December 3, 2009

Why invest in MFs? | Investing in Mutual Funds

Why invest in MFs?
Mutual funds are ideal investment avenues for retail investors because a single unit of mutual fund provides a bouquet of diverse shares, debt and money market instruments. For a small investor with the limited resources he has at his disposal, this would be a dream. More importantly, the investors does not have to pour through financial results and analyse the ratios to decide which shares to buy and which debt or money market instruments to invest in. The professionally qualified and experienced fund manager does it for him. Also, after investing, the investor does not have to monitor the share prices and decide which share to sell and when and which one to buy in its place — the fund manager does it for him. “With minimal fund management fees and no entry load now, an investor gets access to well -researched, well managed equity portfolios at hardly a cost unlike direct equity where he would do his own research, brokerage costs etc.,” says Angirish. Explaining the crucial role of fund managers, Joshi says “Mutual fund is one of the best investment tools for one who is unable to track the market and manage his stock investments efficiently. Fund managers of mutual fund schemes are expected to invest in the quality stocks with longer horizon and manage it through the highs and lows of markets to generate reasonable returns while managing various risk attached to it.

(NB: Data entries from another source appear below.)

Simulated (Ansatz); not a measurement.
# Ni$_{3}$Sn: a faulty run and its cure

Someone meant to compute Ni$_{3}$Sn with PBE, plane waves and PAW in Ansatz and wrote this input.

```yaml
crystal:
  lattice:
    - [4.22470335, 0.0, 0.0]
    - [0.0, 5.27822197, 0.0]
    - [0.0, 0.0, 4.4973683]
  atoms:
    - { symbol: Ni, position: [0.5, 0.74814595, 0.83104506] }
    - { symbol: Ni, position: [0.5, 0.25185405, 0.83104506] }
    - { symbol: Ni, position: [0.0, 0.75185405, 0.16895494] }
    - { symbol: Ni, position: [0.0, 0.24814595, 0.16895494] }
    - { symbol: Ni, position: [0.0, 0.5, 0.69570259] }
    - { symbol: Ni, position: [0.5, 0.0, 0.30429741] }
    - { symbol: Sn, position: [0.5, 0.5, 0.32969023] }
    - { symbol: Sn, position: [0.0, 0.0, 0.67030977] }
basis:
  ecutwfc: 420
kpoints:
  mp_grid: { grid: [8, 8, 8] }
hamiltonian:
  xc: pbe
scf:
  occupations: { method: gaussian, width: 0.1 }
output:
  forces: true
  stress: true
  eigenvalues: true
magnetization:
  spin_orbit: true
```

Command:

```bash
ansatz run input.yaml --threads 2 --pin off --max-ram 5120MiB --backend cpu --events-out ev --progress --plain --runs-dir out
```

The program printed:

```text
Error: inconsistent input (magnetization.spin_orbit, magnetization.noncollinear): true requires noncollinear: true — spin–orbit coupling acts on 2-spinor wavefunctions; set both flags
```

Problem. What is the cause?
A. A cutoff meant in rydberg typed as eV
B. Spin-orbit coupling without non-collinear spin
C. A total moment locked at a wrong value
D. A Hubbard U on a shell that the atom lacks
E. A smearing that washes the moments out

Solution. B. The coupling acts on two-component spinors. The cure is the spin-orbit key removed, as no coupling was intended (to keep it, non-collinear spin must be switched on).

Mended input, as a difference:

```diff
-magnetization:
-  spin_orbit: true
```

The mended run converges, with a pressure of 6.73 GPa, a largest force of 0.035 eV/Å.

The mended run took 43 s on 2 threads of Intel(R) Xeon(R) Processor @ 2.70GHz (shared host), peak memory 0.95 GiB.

MFs have a diversified portfolio of investments spanning across cross section of industries and sectors and, therefore, investing in mutual funds automatically provides the necessary diversification to your investments. Diversification reduces the risk because the stocks in the portfolio of the mutual fund may very rarely decline simultaneously or in the same proportion. “You can invest in asset classes like equities, debt, gold, etc. Apart from diversification in various asset class, it also provides large variety of schemes within asset classes, for e.g. in equity category it has schemes across market caps (large, mid and small cap), themes (e.g. infrastructure), sectors (e.g. banking, power), investment philosophies (value or growth), etc.,” says Joshi.

Investing in Mutual Funds
Now, the question is: how should you decide which scheme is suitable for you? This will primarily depend on the objective of your investment. If you are young and have a specific objective in mind such as buying a house, children’s education, etc. and are looking at getting a lump sum amount after a specific period, the growth schemes are ideal for you as they provide capital appreciation over the long term. However, if you are a retired person looking for regular income, the income schemes are right for you. However, if you are looking for both regular income as well as capital appreciation over the long term, the balanced schemes would be the right choice. If you are looking at investing in mutual fund from the limited purpose of tax planning, you should go for the tax saving schemes, while if you are bullish on a particular sector, you should invest in a sector-specific scheme.

One should also take into consideration one’s risk appetite before investing in mutual funds. “Choice of mutual fund scheme completely depends on your risk profile. For a high risk investor, he can choose an aggressive high beta equity or a specific sector fund. For someone who wishes to invest in equity but with lesser risk, he can choose diversified/large cap or index funds. For someone, who does not prefer risks at all, should look for debt schemes,”
More importantly, the choice should be in line with one’s financials goals. “The starting point for a new investor should be to identife his financial goals, both short-term and long-term ones, as well as his risk profile. A good financial planner will be able to help him with this and will also draw up an asset allocation that is in keeping with the goals and the risk profile. Having these building blocks will itself narrow down the universe of funds that would meet an investor’s risk profile and goals.”

It is also important to check out the performance track record of the fund house. “Retail investors should look at the investment objective of the fund and see whether it fits into their asset allocation. They should look at the historical portfolios and check how the fund is managed and how portfolio looks like. They should look at the background of the fund manager and his previous track record, including some basic checks on the investment team of the fund house. Lastly, they should look at historical track record of the fund. Typically, they should invest in funds which have atleast over 2 years of consistent track record.

“The decision to invest in an equity MF by a retail investor should ideally be driven by aspects like investment objective (tax planning, capital protection, wealth creation etc.), expected returns, risk appetite and investment horizon (short term v/s long term) which are bound to vary. These will be key factors in determining the timing for investment in equity MFs,” sums up Ravi Trivedy, Executive Director — Financial Services, KPMG Advisory Services.